I'm looking at a piece of code that's a custom control that embeds a bit of JavaScript into a page. Part of this JavaScript is generating some static string text directly into the page. I've been running this code for a while now as part of an application I'm working on with a customer.

But a couple of days ago I ran into a couple of problems with this control and as it turns out the problem is that the JavaScript strings embedded into the HTML stream aren't properly encoded. The code used is something like this (grossly simplified):

string markup = "Some Text";

string script = @"
embedHtml("{0}");
function embedHtml(result)
{{
    alert(result)
}}";

this.Page.ClientScript.RegisterStartupScript(typeof(Page), "embedHtml", 
            string.Format(script,markup), true);

The idea is that the code gets some text that comes from the server side and gets embedded into the page. The client script basically takes the embedded string and displays it when the page loads (the real thing embeds a bunch of HTML into the page in dynamic positions but same idea).

Can you spot the problem???

Actually this is all fine and dandy with the code above. It works fine.

But it starts becoming a problem if the text that you are embedding contains special characters. Say the string that you embed contains carriage returns, extended characters or maybe more pertinently - double quotes (which is what blew my code up originally not surprisingly since the embedded string contained HTML).

For example take this C# string assignment on the server:

string markup = "Hello \"Rick\"\r\nRock On";

which when generated into the client side with the code above results in:

embedHtml("Hello "Rick"
Rock On");

which clearly is going to cause a JavaScript  error when the page loads.

The problem is that using

embedHtml("{0}");

or

embedHtml('{0}');

is a string literal and it has to be embedded into the page properly or else code will blow up sporadically as certain characters are part of the strings embedded.
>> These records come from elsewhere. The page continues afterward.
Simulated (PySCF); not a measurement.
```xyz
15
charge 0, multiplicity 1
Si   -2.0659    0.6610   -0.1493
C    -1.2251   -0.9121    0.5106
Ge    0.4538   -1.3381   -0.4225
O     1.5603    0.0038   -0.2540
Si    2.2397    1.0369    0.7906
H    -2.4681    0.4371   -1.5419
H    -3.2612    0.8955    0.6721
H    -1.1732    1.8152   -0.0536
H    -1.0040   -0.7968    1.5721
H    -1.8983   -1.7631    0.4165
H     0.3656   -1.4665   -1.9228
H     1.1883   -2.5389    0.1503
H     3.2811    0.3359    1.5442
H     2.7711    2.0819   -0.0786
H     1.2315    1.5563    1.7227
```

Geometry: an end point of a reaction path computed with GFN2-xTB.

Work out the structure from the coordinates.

The fix for this is to encode the string to embed. The easiest way to use proper JavaScript string encoding is to use JSON encoding on  the string and you can do that with the following code:

/// <summary>
/// Encodes a string to be represented as a string literal. The format
/// is essentially a JSON string.
/// 
/// The string returned includes outer quotes 
/// Example Output: "Hello \"Rick\"!\r\nRock on"
/// </summary>
/// <param name="s"></param>
/// <returns></returns>
public static string EncodeJsString(string s)
{
    StringBuilder sb = new StringBuilder();
    sb.Append("\"");
    foreach (char c in s)
    {
        switch (c)
        {
            case '\"':
                sb.Append("\\\"");
                break;
            case '\\':
                sb.Append("\\\\");
                break;
            case '\b':
                sb.Append("\\b");
                break;
            case '\f':
                sb.Append("\\f");
                break;
            case '\n':
                sb.Append("\\n");
                break;
            case '\r':
                sb.Append("\\r");
                break;
            case '\t':
                sb.Append("\\t");
                break;
            default:
                int i = (int)c;
                if (i < 32 || i > 127)
                {
                    sb.AppendFormat("\\u{0:X04}", i);
                }
                else
                {
                    sb.Append(c);
                }
                break;
        }
    }
    sb.Append("\"");

    return sb.ToString();
}

 

So now we can change the code to:

string markup = wwWebUtils.EncodeJsString("Hello \"Rick\"\r\nRock On");

string script = @"
embedHtml({0});
function embedHtml(result)
{{
    alert(result)
}}";

this.Page.ClientScript.RegisterStartupScript(typeof(Page), "embedHtml", 
            string.Format(script,markup), true);

And voila - that works correctly. The embedded string in the JavaScript now looks like this:

"Hello \"Rick\"\r\nRock On"

Note that the embedHtml({0}) code has removed the quotes around the format/replace parameter as EncodeJsString will create the string with quotes around it so there's no ambiguity about which string delimiters to use. This can also reduce the complexity of code that requires nested string expressions.

This same logic applies if you use script expressions inside of a page:

alert( <%= wwWebUtils.EncodeJsString("My name is Sam\r\nRoll on") %> );

One place where I've actually used this a lot in the past is for client script localization. If you do something like this for example:

alert( <%= HttpContext.GetGlobalResourceObject("Resources","WarrantyDetail") %> );

you can run into the same encoding problems and this code should be changed to:

alert( <%= wwWebUtils.EncodeJsString(HttpContext.GetGlobalResourceObject("Resources","WarrantyDetail")) %> );

I know a lot of people truly disdain 'legacy' ASP classic script tags, but in some cases - localization especially - they are the easiest and most readable way to accomplish the task. Of course the same rules could be implied with a Label or Literal control and encoding the text explicitly in code.

I've run into this problem on a few occasions myself and I see it frequently in other people's code. While it may not be all that common to embed string literals into JavaScript when you do need to do it  it's very important to encode the string.

It's these little details that are easy to miss when working with JavaScript so I'd thought I pass this one along... Hope this helps somebody out.